I was a people-pleaser and while that got me friends, it also got me into a lot of sticky situations.
Many autistic people observe other people’s tone of voice, body language and mannerisms. We hop from group to group, putting on different personas until we find a group that accepts us. We then force ourselves to keep up the facade until the end of the day – until the end of the day, and once we take it off, we are left with a tired, confused, and broken version of ourselves.
We do not know which traits are ours and which ones are fictional to us.
So, what happens when we don’t mask? Chloe Hayden found that 43% of autistic teens never interact with their peers outside of school; 54% have never received phone calls and texts; and 50% have never been invited to a party or activity.
Why should autistic people have to mask their true selves just to get a sense of connection like everybody else?
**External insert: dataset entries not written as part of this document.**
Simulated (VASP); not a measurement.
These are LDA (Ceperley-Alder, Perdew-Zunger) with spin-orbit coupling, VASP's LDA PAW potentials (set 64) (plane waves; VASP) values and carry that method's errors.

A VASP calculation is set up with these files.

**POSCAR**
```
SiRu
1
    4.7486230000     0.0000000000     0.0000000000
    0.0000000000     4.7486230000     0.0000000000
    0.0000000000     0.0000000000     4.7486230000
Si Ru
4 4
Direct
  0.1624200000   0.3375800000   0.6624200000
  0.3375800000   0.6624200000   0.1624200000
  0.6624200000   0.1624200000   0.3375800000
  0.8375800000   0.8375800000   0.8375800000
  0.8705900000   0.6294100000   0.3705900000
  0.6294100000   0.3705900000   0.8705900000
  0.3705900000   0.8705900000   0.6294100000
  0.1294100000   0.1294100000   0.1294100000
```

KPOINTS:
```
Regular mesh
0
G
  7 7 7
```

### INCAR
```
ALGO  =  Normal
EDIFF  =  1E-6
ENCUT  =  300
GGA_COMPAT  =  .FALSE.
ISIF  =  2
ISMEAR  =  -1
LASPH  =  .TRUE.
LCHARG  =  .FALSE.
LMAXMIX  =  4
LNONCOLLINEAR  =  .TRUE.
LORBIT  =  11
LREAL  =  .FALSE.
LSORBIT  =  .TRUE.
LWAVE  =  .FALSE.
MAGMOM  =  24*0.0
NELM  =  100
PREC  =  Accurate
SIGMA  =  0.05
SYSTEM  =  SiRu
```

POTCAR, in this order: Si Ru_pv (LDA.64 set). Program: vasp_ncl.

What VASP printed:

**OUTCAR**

I certainly felt burnt-out and, at times, isolated for a long time, at least up until I was in third year. But then, a friend I had made set up a little organisation in school called B.R.I.G.H.T. Corporation, where we would research random topics and present them to the class.
I volunteered for it to help support my friend and with our shared love of knowledge, we became even closer as friends. I felt like I could be my true self around him and that began my unmasking journey. I don’t have that many friends now and, while I do feel lonely at times, I really am content with where I am now.
The confidence I have gained from that small step has been immense. I am a class captain and am currently volunteering as a member of my local Comhairle na nÓg. There are 31 councils nationwide and they enable young people to collaborate with decision-makers about the issues that affect them, such as mental health, education and road safety.
I am part of a team developing an app to help students with the stress of exams and study. For anyone who is interested in social justice and making friends with like-minded people, I would suggest volunteering with Comhairle na nÓg.
So here I am, as Bill Clinton would say, ‘changing the odds’ through overcoming challenges, making friends and being an active volunteer in my community. That is why I strongly encourage autistic people to embrace their true selves and their passions.
You like reading? Join a book club. You like dancing but there’s no classes? Set up your own. Embrace yourself, find your tribe and you may gain lifelong friends.
Be kind, be a friend and volunteer in your community when you can, because ‘Volunteerism is an act of heroism on a grand scale and it matters profoundly. It does more than help people beat the odds: it changes the odds’.
What you do matters, be open to opportunities because, as Lydia Maria Child once said, ‘An effort made for the happiness of others lifts us above ourselves’.